Chaos Engineering

Approaching Chaos

How to think about starting chaos engineering

Attempting chaos engineering in an organization for the first time can be a challenge. Let’s assume that all the right people are bought into the idea, what next? There are two wildly different approaches you can take. First is finding ways to automate chaos experiments, using tools like chaos monkey to inject faults1, or an entire platform dedicated to it like gremlin2. Alternatively, they can be performed manually. Both have their appeals—manual experiments can add exponentially more value in the right scenarios. Chaos engineering lends engineers to think about technical systems and their resilience being evaluated by observable and quantifiable metrics, but often, the incident response and socio-technical attributes of doing it are left out in fully automated systems.

The value of full-automation is baking reliability into products and services—it’s mandatory when anything can fail at anytime. This is enforced by having randomized sets of experiments run to inject faults into the system. An interesting finding might ping the active on-call and they might get some exposure to this failure mode but all the responsibility of dealing with the incident likely falls onto a single individual, perhaps discussed during a post-mortem analysis of the event in a way that is actionable, but maybe not. Perhaps this is one factor in ensuring reliability concerns become culture norms, the other part is making sure that the engineers writing the software have incentives to fix issues. One approach to doing this is sharing pagers with an incident team.

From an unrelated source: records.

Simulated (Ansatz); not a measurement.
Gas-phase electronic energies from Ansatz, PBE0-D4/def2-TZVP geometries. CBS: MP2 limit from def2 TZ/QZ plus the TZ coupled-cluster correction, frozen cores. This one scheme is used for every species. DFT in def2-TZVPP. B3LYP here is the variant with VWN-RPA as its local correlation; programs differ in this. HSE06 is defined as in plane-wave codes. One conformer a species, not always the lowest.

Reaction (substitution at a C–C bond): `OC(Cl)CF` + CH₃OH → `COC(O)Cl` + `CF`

The core strength of manual runs is knowledge sharing. Putting people in the same room with various degrees of expertise during different stages of an experiment will make engineers stronger and more knowledgeable about the actual behavior of the systems. This allows people to update their mental models, tune their telemetry, and update incident response plans in preparation to the experiment and its follow-up. Gathering the necessary information to answer questions gives people a chance to discover more things about their system and how to work with it, which is an important training activity. Since the activity is being done as part of an experiment it becomes work rather than an exercise and has a larger chance of growing an engineer because there is no answer book, they’ll have to figure it out, which is a skill worth building. The follow-up that happens after experiments also teases out things that can be improved from both the technical and socio-technical systems being analyzed. How did someone respond to an incident? Who was paged? What is the narrative of our telemetry? All of these things get actively discussed in manual runs, which are often left out of automated runs. They give you insight into the ability of engineers and the culture that surrounds you. They also give you a chance to organically build incident response skills in people that may never have responded to an incident before. In real incidents cortisol levels run high, sleep deprivation kicks in, people perform worse. Manual runs can help people learn how to operate with slightly elevated cortisol levels and help internalize the triage and response process in that particular scenario, critically, when the stakes are lower.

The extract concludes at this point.